Given their arrogance, pomposity and habitual absurdities, it is hard not to feel a certain satisfaction with the comeuppance that Brexit has delivered to the unaccountable European Union bureaucrats in Brussels.
Nonetheless, we would do well to refrain from smug condescension. Unity is not easy. What began in 1951 as a six-member European Coal and Steel Community was grounded in a larger conception of a united Europe born from the ashes of World War II. Seven decades into the postwar era, Britain wants out and the EU is facing an existential crisis.
Yet where were we Americans seven decades into our great experiment in continental confederation, our “more perfect union” contracted under the Constitution of 1787? At Fort Sumter.
The failure of our federal idea gave us civil war and 600,000 dead. Brexit has killed no one (so far). Moreover, Europe never had our advantage of a common language, common heritage and common memory of heroic revolutionary struggle against a common (British) foe. The European project tries to forge the union of dozens of disparate peoples, ethnicities, languages and cultures, amid the searing memories of the two most destructive wars in history fought among and against each other.
The result is the EU, a great idea badly executed. The founding motive was obvious and noble: to reconcile the combatants of World War II, most especially France and Germany, and create conditions that would ensure there could be no repetition. Onto that was appended the more utopian vision of a continental superstate that would once and for all transcend parochial nationalism.
That vision blew up with Brexit on June 23. But we mustn’t underestimate the significance, and improbability, of the project’s more narrow, but still singular, achievement — peace.
Not only is there no armed conflict among European states. The very idea is inconceivable.
Give the EU its due. It has championed and advanced a transnational idea that has helped curb the nationalist excesses that culminated in two world wars.
Advanced not quite enough, however. Certainly not enough to support its disdainful, often dismissive, treatment of residual nationalisms and their democratic expressions.
Such high-handed overriding of popular sentiment could go on only so long. Until June 23, 2016, to be precise.
To be sure, popular sentiment was rather narrowly divided. The most prominent disparity in the British vote was generational. The young, having grown up in the new Europe, are more comfortable with its cosmopolitanism and have come to expect open borders, open commerce and open movement of people. They voted overwhelmingly — by 3 to 1 — to Remain. Leave was mainly the position of an older generation no longer willing to tolerate European assaults on British autonomy and sovereignty.
What pushed the Leave side over the top was less policy than primacy. Who runs Britain? Amazingly, about half of the laws and regulations that govern British life today come not from Westminster but from Brussels.
Brexit was an assertion of national sovereignty and an attempt, in one fell swoop, to recover it.

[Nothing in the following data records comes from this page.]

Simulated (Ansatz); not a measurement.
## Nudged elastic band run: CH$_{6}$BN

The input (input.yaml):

There is much to admire in that impulse. But at what cost? Among its casualties may be not just the European project but possibly the United Kingdom itself. The Scots are already talking about another vote for independence. And Northern Ireland, which voted to remain in the EU, might well seek to unite with the Republic.
Talk about a great idea executed badly. In seeking a newly sovereign United Kingdom, the Brits might well find themselves having produced a little England.